Britain's financial regulator is examining Royal Bank of Scotland's portfolio of troubled commercial property loans, as the European debt crisis injects fresh volatility in property prices, industry sources said.
The Financial Services Authority (FSA) wrote to the head of RBS's Global Restructuring Group (GRG), Derek Sach, last week after sending over officers to quiz staff, assess the potential risks posed by market turbulence and monitor the business.
One source familiar with the situation said the FSA was keen to understand taxpayer-owned RBS's exposure to real estate through GRG, which holds about 40 bln pounds ($62 billion) of troubled commercial property loans among other businesses in intensive care, and through its West Register unit.
"A letter was sent last week," the source said. "The FSA wants to know what happens if commercial real estate completely drops, what the risk position is."
RBS declined to comment.
The bank, which avoided collapse in 2008 only after a 45 billion pound taxpayer bailout and billions more in state-backed loans, set up West Register in the 1990s to take on properties from highly distressed lending situations to avoid selling them in the open market at knockdown prices.
Instead, the bank sells distressed properties to West Register, allowing RBS to avoid crystallising losses, since the assets remain on its group balance sheet. Several market sources have estimated West Register is about 1 bln pounds in size.
A second source familiar with the matter said the FSA wanted to understand how and why some commercial property assets were moved into GRG and West Register, which holds many lower quality assets outside prime city business hubs, while others were not.
"West Register is not working very well — they have severe capital costs restraints, and the FSA is not very happy with the whole concept," the second source said.
A spokesman for the FSA, which has stepped up its so-called "intrusive supervision" of the banking industry in the wake of the last credit crisis, declined to comment.
BRICKS AND STONES
RBS, once a small Scottish retail bank, staged a meteoric rise over two decades with an aggressive expansion into wholesale banking and commercial real estate that was brought to an ignominious end as the unfolding credit crisis sent property values plummeting in late 2007 and 2008.

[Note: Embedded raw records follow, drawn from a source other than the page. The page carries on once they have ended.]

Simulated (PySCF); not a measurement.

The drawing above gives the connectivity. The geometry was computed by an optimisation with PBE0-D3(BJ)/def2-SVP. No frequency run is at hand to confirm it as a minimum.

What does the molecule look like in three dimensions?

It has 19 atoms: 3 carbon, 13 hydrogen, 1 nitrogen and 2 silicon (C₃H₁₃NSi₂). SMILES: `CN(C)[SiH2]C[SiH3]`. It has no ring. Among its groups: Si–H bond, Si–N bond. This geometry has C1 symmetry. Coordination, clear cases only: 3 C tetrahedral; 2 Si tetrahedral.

The bank, now 83% state-owned, remains one of the most active in Britain in real estate as the global and UK commercial property markets teeter back from the brink after a recession in which commercial property prices plunged 45 percent and defaults surged on loans held by bailed-out banks such as RBS and Lloyds Banking Group .
Undaunted, RBS remains on the acquisition trail. It is close to seizing control of the UK's Jarvis Hotels and in June took control of 42 Marriott hotels across Britain, appointing Ernst & Young receivers of the 1 bln pound asset.
Real estate prices have remained subdued, with a muted recovery in prices being led by prime-grade assets.
However, secondary-grade property — on the fringes of and outside key business centres — forms a substantial chunk of the assets on GRG's books, and this remains the worst-hit and most volatile part of the commercial property market.
Reuters reported earlier this week that a 1.4 bln pound deal between RBS and Blackstone to rid the bank of some of its problem loans on secondary property portfolio "Project Isobel" could fall apart, robbing the industry of a template for similar transactions.